Second Yaddo Author Among Finalists

 
Alan Hollinghurst
Alan Hollinghurst
Book: The Line Of Beauty
Book: The Line Of Beauty

- Alan Hollinghurst’s The Line of Beauty, a novel he largely finished at Yaddo, is the winner of the 2004 Man Booker Prize for Fiction, it was announced Tuesday in London.
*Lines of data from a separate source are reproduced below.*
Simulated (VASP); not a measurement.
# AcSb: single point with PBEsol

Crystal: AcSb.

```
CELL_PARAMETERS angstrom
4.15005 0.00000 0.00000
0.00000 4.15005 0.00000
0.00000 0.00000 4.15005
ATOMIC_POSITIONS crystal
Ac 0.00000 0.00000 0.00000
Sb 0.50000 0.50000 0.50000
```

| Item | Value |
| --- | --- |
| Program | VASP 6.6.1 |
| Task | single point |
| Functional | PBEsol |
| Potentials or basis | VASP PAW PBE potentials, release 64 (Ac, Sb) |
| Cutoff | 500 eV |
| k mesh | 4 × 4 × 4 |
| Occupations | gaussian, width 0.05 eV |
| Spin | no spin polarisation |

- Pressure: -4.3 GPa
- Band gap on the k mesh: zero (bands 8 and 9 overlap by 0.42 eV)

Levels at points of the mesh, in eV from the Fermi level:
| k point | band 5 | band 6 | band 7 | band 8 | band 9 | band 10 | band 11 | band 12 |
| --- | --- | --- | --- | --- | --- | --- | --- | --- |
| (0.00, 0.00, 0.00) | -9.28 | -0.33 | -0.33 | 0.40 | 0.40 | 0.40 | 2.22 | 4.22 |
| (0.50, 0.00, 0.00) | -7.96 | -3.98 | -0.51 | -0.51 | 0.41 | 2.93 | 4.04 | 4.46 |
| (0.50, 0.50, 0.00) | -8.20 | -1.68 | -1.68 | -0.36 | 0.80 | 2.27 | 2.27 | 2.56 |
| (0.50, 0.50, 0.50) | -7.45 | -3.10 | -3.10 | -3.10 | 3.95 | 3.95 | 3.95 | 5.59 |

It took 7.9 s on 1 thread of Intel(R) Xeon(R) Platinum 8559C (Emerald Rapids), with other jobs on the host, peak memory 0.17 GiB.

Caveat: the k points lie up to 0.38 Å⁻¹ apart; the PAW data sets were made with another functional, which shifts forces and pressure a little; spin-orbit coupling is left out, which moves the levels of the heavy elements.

Critics have lavished praise on The Line of Beauty, calling it a “masterpiece” and “brilliantly written.” It is Mr. Hollinghurst’s fourth novel, and he has said it was his most challenging project to date, labeling it a summation of and development from all of his previous fiction. The Line of Beauty is the story of an innocent young gay man (a Henry James scholar) who gets caught up in the confusing world of 1980s British politics when he moves into the attic room of a prominent family and finds himself able to pursue his own private obsession with beauty, a prize as compelling to him as power and riches are to his friends.

The Booker Prize, Britain’s premier fiction award, is given every year to a novel by a writer from Britain, the Republic of Ireland, or one of the Commonwealth countries, including Australia, Canada, and India. The award includes a cash prize of approximately $80,000 and almost certainly guarantees an increase in sales for the book and worldwide recognition for Mr. Hollinghurst. Judges initially read 132 novels to name six finalists.

Mr. Hollinghurst, who has twice been a guest at Yaddo, held the Eli Cantor Residency for Writers when he was at Yaddo in 2002. He studied and then taught English at Oxford and was for several years deputy editor of The London Times Literary Supplement. His previous novels are The Swimming-Pool Library (winner of the Somerset Maugham Award), The Folding Star (shortlisted for the Booker Prize in 1994 and winner of the James Tait Black Memorial Prize), and The Spell. Mr. Hollinghurst, 50, was one of Granta’s Best Young British Novelists in 1993. He lives in London.

A book by another Yaddo writer, The Master by Colm Toíbín, was among those shortlisted for this year’s Booker Prize. Other shortlisted titles for the 2004 award included Bitter Fruit by Achmat Dangor, The Electric Michelangelo by Sarah Hall, Cloud Atlas by David Mitchell, and I’ll Go to Bed at Noon by Gerard Woodward. The winner and each of the shortlisted finalists receive a designer-bound edition of their book, and the remaining five authors receive a cash prize of about $4,000.